Note: There is no need to implement a coherence protocol. We use a pseudo-translation layer
(memsys_convert_vpn_to_pfn()) that produces physical addresses unique to each core. Since
there is no physical address overlap between cores, there is no need to maintain coherence
information.

Your objective is to write two functions in memsys.cpp:
1. memsys_access_modeDE, which returns the delay required to service a given request.
2. memsys_L2_access_multicore, which is called by memsys_access_modeDE and returns
the delay for servicing a request that accesses the L2 cache.

Part E: Implement Static Way Partitioning (2 points Extra Credit)

Reference execution time: 26-27 sec per trace mix
Shared caches can cause an ill-behaved application to completely consume the capacity of the
shared cache and cause significant performance degradation to the neighboring application. This
can be mitigated with way partitioning, whereby each core can be given a fixed quota of ways per
set. In this part you will implement static way partitioning for a system consisting of two cores. We
will provide “SWP_core0ways” as the quota for core 0 (the remaining N-SWP_core0ways
becomes the quota of core 1).

Note 1: Invalid lines are still the prime candidates for selection, even if selecting an invalid line as
victim results in a core’s quota being temporarily exceeded.
Note 2: When selecting a victim among multiple valid lines within a partition, use LFU+MRU as
your replacement policy.

Your objective is to update cache_find_victim in cache.cpp to handle SWP.
How to run the simulator:
1. ./sim -h (to see the simulator options)
2. ./sim -mode 1 ../traces/*.mtr.gz (to test the default configuration)
3. ../scripts/runall.sh runs all configurations for all traces
4. ../scripts/runall.sh takes nearly 30 minutes to execute.

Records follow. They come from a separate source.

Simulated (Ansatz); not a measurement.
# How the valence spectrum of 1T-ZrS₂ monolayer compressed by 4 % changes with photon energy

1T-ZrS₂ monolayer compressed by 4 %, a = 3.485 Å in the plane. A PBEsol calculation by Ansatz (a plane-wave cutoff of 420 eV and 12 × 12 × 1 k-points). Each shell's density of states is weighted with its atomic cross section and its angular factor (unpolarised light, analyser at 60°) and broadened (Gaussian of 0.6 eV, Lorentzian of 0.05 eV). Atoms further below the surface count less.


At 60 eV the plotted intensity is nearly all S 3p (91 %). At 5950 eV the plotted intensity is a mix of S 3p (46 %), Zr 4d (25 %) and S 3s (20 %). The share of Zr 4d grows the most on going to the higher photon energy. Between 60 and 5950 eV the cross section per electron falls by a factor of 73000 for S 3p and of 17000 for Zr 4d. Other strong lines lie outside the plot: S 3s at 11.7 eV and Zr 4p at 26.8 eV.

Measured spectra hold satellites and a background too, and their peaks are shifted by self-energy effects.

WHAT TO SUBMIT FOR Parts A+B+C:
For phase 1 (parts A, B, C) you will submit a compressed folder:
1. src_ABC.tar.gz, containing the src folder with all source code files and the makefile:
src_ABC.tar.gz:
src/*.cpp
src/*.h
src/makefile

WHAT TO SUBMIT FOR Part D (+E):
For phase 2 (parts D, E) you will submit a compressed folder:
1. src_DE.tar.gz, containing the src folder with all source code files and the makefile:
src_DEF.tar.gz:
src/*.cpp
src/*.h
src/makefile

REFERENCE MACHINE:
Gradescope autograder:
A simple autograder on Gradescope generates a score based on the difference of the reference
outputs and your code’s outputs for a subset of all traces. Please note that the autograder is not
comprehensive and your code will be tested against additional traces.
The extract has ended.